Tuesday, July 28, 2009

The Aqua Mustang 93 – JUSTICE


I was not worried any more about my parents seeing my report cards that were sent down to Connecticut from the Holderness School in the far north. My grades now were no longer the lowest in the school. They were suddenly the highest, higher even than my twin brother’s. I wondered if I had not by now supplanted him as the twin the family would admire.

But when I was home my mother gave me a look that said we can see through you. Then she read me the comment from the boarding school’s headmaster, the rector, Mr. Weld. “Fred is very concerned with social justice in the abstract, but he is a thorn in his floor leader’s side.”

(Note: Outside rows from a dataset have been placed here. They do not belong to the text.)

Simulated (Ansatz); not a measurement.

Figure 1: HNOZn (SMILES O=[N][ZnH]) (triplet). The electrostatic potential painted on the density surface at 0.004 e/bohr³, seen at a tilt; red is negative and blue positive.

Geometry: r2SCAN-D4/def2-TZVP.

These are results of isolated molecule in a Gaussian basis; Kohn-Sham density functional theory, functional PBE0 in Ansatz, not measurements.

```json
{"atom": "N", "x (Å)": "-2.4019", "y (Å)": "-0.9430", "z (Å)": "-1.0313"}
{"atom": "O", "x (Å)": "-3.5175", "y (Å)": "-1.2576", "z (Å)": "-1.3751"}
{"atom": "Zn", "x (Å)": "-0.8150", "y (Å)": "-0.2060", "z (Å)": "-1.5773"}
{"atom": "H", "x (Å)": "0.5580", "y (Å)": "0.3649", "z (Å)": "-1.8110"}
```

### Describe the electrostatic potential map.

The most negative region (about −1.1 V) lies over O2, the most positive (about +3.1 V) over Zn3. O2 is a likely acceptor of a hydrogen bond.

The problem with the floor leader, Terry Weathers, who had been one of my friends when I thought I had no friends in the school, was that I was never on time for anything, always collecting demerits, which for some reason made our floor look bad. And in the room inspections carried out by Mrs. Chase, the basketball coach’s busybody wife, the grade given to my never neat enough room brought down the floor’s rating. And that wasn’t the only thing. I passed out heavy instant coffee that I made from the hot water tap in the communal shower/lavatory. Also, I would often leave the dorm without permission during study times, and it was suspected, though they had not caught me yet, that I was even leaving the dorm after lights out.

But shouldn’t my parents and the headmaster be happy that I was attuned to justice and injustice not just in the school but in the big world that I would enter one day?

Having political views, particularly about justice, was coming to seem like an identity for me. It may have started, this justice thing, back before all the changes when I was the school’s most unpopular boy. It also may have had to do with my connection to the Social Studies teacher, Archie Stark, who was a Quaker and hated McCarthyism and put me in touch with A.J. Muste’s Fellowship for Reconciliation.

Or maybe it was because I read Dickens and Steinbeck, and had quickly learned that people like school bullies were despised in bigger worlds. Also, books showed me that it was not unusual that people who counted in life and politics had been ridiculed and sometimes beaten by the sort of people who had ganged up on me, ridiculing and beating met at this school. Even Ghandi had had his bad early days. Nothing abstract here.

But what really got me going was my rapid rise in the debating world – the dumb kid in the school one day, and another day the number one debater in New England while not yet 16. Rising by winning arguments.

When I tried to figure it out, I fell back on my days in the White Mountains of New Hampshire, my summers in those big formal family houses. I knew from his books and stories that my grandfather Gaga has been in the first stage of the Russian Revolution. Afterwards he had made a case for Kerensky as being a third way alternative to the Bolsheviks and the Czarists, and no one listened. But I could quote him in debates, compare a possible third way in Russia with a possible third way in China, which had just been overrun by the Communists. Not only would it make some sense, or at least confuse my opponents, it would also tie me to this family where I so often suspected I was an outcast.

I wondered why it should make my mother seem so satisfied that Mr. Weld was looking down on me. I wondered if I could ever right the balance in my family or in the world, or if whatever I did I would still be the bad twin to my brother’s good twin.